A GENTLEMAN COACHMAN
To this Mr. Montagu replies—
“My Dearest,
“I am more concerned than j can express at the peril you were in. I tremble and shudder when j consider how fatal the consequences might have been if you had been actually overturned.... I have inquired after the cause of this unhappy affair, and though Ned says he cannot say the coachman was drunk, still he had been at the Ale House, and when he came home said there was no danger, and that the boys made almost as much noise as his Mistress. I find he is a lazy, proud, and what they call a gentleman coachman, and such as j would very soon get rid of.”
Ned was the head groom, and Mrs. Montagu proposed substituting him for the coachman, as he was honest and sober. To this her husband replies, “I wish he had more experience, but j should with all that think j run no great hazard in trusting him, besides he might practise to go out with the six horses of times when you did not want him.” To turn a lumbering coach and six must have been a most intricate affair. Ned was promoted to be coachman, but only to practise with the coach and six; “a coachman to a Mr. Lambard, and afterwards to Captain Pannel’s heir,” was employed when the coach went out, being then under a job-master, one Mr. Jarret, and a chaise and pair conveyed Mrs. Montagu to the Wells.
“The gentleman here ordered the place of my danger to be mended and acquainted me he had done so, and hoped I should not be frighted away from the balls.
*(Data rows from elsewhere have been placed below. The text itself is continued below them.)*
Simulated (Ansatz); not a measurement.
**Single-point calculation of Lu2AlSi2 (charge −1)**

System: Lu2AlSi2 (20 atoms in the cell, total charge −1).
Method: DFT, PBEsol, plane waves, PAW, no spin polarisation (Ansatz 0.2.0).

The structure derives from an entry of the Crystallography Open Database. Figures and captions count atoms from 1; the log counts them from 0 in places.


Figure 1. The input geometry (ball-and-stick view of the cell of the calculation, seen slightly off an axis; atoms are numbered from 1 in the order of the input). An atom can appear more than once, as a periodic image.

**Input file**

“Sir Roger Twisden inquired much after you and my Father. He stays but a few days here. Lord Bath was ill again yesterday, he told me he was mortified that he had never been able to wait on me, but he was so weak he could not venture to trouble any one with a visit. I think he is in a bad way, but has a great deal of witt whenever he is tolerably well. His Lordship, I know, has been prejudiced in my favour by some of his friends, who are also friends of mine and Mr. Domville in particular, which I believe has given him a desire to be acquainted with me, but I believe he will hardly be able to make a visit this season, and in London he never visits any one who does not inhabit a ground floor. He has still a fine countenance, and those piercing eyes that denote a mind extraordinarily lively and penetrating.”
CHARACTER OF LORD BATH
William Pulteney, Earl of Bath, was born in April, 1684, hence he was at this period turned seventy-six. He had lost his wife, née Anna Maria Gumley, in 1758. Mrs. Montagu must have known him in a superficial society way, as a description of a great rout given by Lady Bath some years previously is in this book. But now was to commence that tender intimacy and affectionate friendship between them that lasted to his death, and which prompted him, even in the act of dying, to stagger from his bed and write a few lines of adieu to her as his last effort—sacred lines which I possess and treasure! For his political character I must refer the reader to history, and the “Dictionary of National Biography.” As regards his private character I cannot do better than quote Elizabeth Carter’s account of him in “Memoirs of her Life.” It was probable that through Mrs. Carter, who was a great friend of his, he began to appreciate the manifold charms of Elizabeth Montagu. This is what Mrs. Carter says—
“None of his friends, I believe, will remember him longer and very few with equal affection. Indeed, there was something in his conversation and manners more engaging than can be described. With all those talents which had so long rendered him the object of popular admiration, he had not the least tincture of that vanity and importance which is too often the consequence of popular applause. He never took the lead in conversation, or even assumed that superiority to which he had a claim, as he was blessed with an exemption from many of the pains and infirmities of old age; he had none of its defects. In so many months as I was continually in his company last year (1763), I do not recollect a single instance of peevishness the whole time. His temper always appeared equal. There was a perpetual flow of vivacity and good humour in his conversation, and the most attentive politeness in his behaviour, nor was this the constrained effort of external and partial good breeding, but the natural turn of his mind, and operated so uniformly on all occasions that I never heard him use a harsh or even an uncivil expression to any of his servants.”